Data analysis
Data analysis takes on many names and may forms. In the context of this resource data analysis is the use of code or tools to process the data we have collected, cleaned and formated for use. This is where we use our data to inform our decision making, identify themes and gaps in the research and find evidence to support findings.
Methods for analysis
Once the text is cleaned and formatted it can be computationally processed using a number of different methods, depending the analysis you want to undertake. Explore some of popular the methods below.

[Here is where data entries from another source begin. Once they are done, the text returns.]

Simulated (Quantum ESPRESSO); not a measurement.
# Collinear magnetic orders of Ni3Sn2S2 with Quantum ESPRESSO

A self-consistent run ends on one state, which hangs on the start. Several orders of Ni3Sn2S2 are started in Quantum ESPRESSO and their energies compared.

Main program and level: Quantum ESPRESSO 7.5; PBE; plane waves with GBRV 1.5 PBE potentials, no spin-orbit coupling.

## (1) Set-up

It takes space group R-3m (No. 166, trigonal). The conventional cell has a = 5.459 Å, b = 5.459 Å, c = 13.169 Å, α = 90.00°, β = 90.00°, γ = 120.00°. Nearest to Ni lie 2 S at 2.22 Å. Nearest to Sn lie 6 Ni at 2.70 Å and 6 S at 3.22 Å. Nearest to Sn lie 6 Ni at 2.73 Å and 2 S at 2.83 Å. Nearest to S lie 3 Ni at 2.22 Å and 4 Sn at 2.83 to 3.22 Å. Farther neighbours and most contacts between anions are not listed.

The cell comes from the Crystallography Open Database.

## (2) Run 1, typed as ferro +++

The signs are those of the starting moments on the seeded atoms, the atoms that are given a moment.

Natural language processing (NLP) techniques
Natural language processing (NLP) is the branch of artificial intelligence (AI) technology to train a computer to understand, process, and generate language. Search engines, machine translation services, and voice assistants are all powered by the technology. Source: Bell & Olavsrud, 2021
The following NLP tasks break down text into analysable parts:
NLP method | Description | Example |
Tokenization | Splits the text into sentences and sentences into words; changes to lowercase and removes punctuation. | This is creates a ‘bag of words’ for analysis |
Stop word removal | Uses standard language stop word dictionaries which can be amended. | removes words such as “the”, “and”, “it”, “so”, “this”, “page”, “of”…. |
Lemmatization | Third person words are changed to first person and verbs in past and future tenses are change into present. | Alters change, changing, changes, changed… to change |
Word stemming | Words are reduced to their root form. | Changes victorious, victories, victory… to victor |
Special characters removed | Characters that cannot be understood are removed. | * @ # ! » |
Part-of-speech tagging | Categorises words in a text in correspondence with a particular part of speech. | Her (pronoun) hat (noun) is (verb) grey (adjective) . |
Shallow parsing | Chunks phrases from unstructured text. | Identifies sentences, verb phrases, noun phrases. |
Syntactic parsing | Finds structural relationships between words in a sentence. | Can for example identify a noun phrase as being formed by a determiner, followed by an adjective, followed by a noun. |
Machine learning
Machine learning is a branch of AI and a process of teaching a computer system to recognise patterns in text without explicit human programming. Machine learning can be either unsupervised (with minimal human intervention) or supervised (with more human intervention). Explore machine learning at Zdnet.com. Analysis using Machine learning includes topic modelling, and Naive Bayes Classification, which are detailed below.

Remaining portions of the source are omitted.